Photos by Shelley Leopold

In the next month or so, Los Angeles will lose perhaps it greatest (sanctioned)
ode to public art: LACMA’s parking garage, which is to be torn down to make
room for the Eli Broad collection’s new home. If you’ve never paid close attention
— or the money to park inside — now’s the time to check out the celebration
of street art it has become since October 2000, when husband and wife team Barry
McGee and Margaret Kilgallen were commissioned to “bomb” the second floor of
the structure in commemoration of the show “Made in California.”

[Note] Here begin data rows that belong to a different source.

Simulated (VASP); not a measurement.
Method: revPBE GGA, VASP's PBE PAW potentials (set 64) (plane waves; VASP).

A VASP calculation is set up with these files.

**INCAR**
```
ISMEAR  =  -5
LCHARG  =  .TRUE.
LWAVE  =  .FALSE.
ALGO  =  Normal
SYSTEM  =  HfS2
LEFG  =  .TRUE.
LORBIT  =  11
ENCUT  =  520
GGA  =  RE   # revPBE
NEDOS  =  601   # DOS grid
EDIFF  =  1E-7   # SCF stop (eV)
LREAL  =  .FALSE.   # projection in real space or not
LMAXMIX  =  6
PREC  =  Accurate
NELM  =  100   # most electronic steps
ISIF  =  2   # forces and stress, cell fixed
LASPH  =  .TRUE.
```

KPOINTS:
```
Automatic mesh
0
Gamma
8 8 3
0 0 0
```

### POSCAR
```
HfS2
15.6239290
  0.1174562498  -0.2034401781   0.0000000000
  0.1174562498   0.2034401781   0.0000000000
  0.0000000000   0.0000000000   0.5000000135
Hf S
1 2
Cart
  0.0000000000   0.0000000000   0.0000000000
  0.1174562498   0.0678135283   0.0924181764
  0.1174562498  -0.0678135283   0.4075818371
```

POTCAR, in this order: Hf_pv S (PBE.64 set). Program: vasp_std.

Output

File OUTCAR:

Over the last five years, Kilgallen’s smoking, trudging, scowling women and
McGee’s signature sad-sack faces and meticulously drawn messages have inspired
uncoerced homages from several locally and internationally known artists: N.Y.-based
graffiti trio FAILE’s collage stencils; Spanish tagger PEZ’s bubbly alien figures,
and Obey Giant guru Shepard Fairey’s looming wheat-paste policeman.
Others have left their marks, and their marks have left the building, thanks
apparently to a new kind of art thief: a panel by Meta disappeared, and rumor
has it that a mosaic by the French phenom Space Invader was chipped away.
And now the real chipping begins. Although LACMA officials say that all of the
garage art has been photographed for the archives, no plans have been made to
preserve any part of the actual structure.
On November 27, to “acknowledge change at the museum,” the top level of the
parking structure will be opened to the public for a “chalk-in” celebration,
from 11 a.m. to 5 p.m. People will be encouraged to contribute chalk drawings
inspired by wall-projections of pieces from the museum’s collection. A DJ will
add mood music. It’s free.
Most graffiti fans and the artists themselves will likely argue that the beauty
of street art is in its impermanence; that the destruction of the art left to
LACMA’s garage is a fitting end. But one can only hope that the energy and spirit
used to create that art can live on in the new Eli Broad building — or on it.